NEWS

Outgoing councillor non-committal about plans

MOVING ON: Outgoing Ward 26 councillor John Parker just outside his nearly vacated city hall office.
MOVING ON: Outgoing Ward 26 councillor John Parker just outside his nearly vacated city hall office.

It’s two and a half weeks after the municipal election. Yet, as John Parker walks the corridor by his soon-to-be-vacated city hall office, he is stopped repeatedly by staff and fellow councillors telling him they’re sorry to see him go.

Among those is North York councillor James Pasternak, who tells the outgoing Ward 26 representative he is a graduate of Leaside High School. He then asks what Parker’s plans are, going forward.

“I haven’t planned anything beyond lunch today,” Parker quips.

The two-term councillor for Don Valley West was the only incumbent defeated on Oct. 27, losing by almost 15 points to businessman and former police officer Jon Burnside, who had almost beaten him in 2010.

Sitting in his now-barren office, devoid of personal mementos and surrounded by half-filled bookshelves featuring only bylaws and the city’s official plan, Parker reflects on his time in office and acknowledges his efforts and approach to politics might have been his undoing.

In a typically frank conversation, he said he refused to “indulge in a shameless and irresponsible approach to government” that could ensure “perpetual employment” at council. He cited cases where other councillors would propose last-minute amendments at council meetings after decisions had already been made and agreed upon, so they could “write home” to constituents to tell of their victories on council.

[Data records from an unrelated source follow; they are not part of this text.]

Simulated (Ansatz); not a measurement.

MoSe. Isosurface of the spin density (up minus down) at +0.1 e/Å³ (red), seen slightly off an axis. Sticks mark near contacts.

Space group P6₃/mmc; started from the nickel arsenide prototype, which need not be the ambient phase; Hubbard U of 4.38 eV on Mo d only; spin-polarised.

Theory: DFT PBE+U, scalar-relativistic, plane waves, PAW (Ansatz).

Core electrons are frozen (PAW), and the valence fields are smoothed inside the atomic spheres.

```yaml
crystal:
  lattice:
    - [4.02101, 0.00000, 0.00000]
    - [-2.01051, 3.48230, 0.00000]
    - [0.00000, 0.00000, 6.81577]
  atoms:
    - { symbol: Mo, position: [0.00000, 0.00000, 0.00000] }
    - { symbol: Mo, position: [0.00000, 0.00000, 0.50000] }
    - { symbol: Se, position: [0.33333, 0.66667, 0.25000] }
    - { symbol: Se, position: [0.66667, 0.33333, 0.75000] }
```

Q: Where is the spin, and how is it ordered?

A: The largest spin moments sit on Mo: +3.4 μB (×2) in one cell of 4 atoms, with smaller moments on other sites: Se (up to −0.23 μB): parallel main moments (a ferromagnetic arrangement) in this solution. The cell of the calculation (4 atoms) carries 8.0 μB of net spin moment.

“If I wanted something I advanced my cause fair and square, through the course of the process,” he said. “Once we had arrived at something that is the product of everyone’s contribution, I never indulged in that vanity of pulling a fast one on the floor of council to get something through the back door that I couldn’t get any other way.”

Describing his approach to work at city hall as an effort to be “part of the 10 percent,” Parker called upon the words of U.S. diplomat Henry Kissinger: “Ninety percent of politicians give the other 10 percent a bad reputation.”

“I’ve always done my best to try to be part of the 10 percent,” he said.

Parker’s work often dealt with development proposals, including one for the 63-acre Celestica site on the northwest corner of Don Mills Road and Eglinton Avenue East, which will be “an issue for years to come,” he said.

The proposal is seeking to change the designation for the area from employment land to mixed use, allowing for the construction of condominiums, offices and shopping centres. This is not all different from what Leaside’s old factories have seen in recent years, Parker said.

“That kind of story to one degree or another is what we are facing throughout the city,” he said. “And we’re facing it in Leaside as much as anywhere else.”

Parker says he is serious about not having immediate plans for his future, and gives no indication whether politics or perhaps a return to law might be in the cards.

“Like I said on election night, Yogi Berra once said ‘One should never make predictions, particularly about the future’,” he said.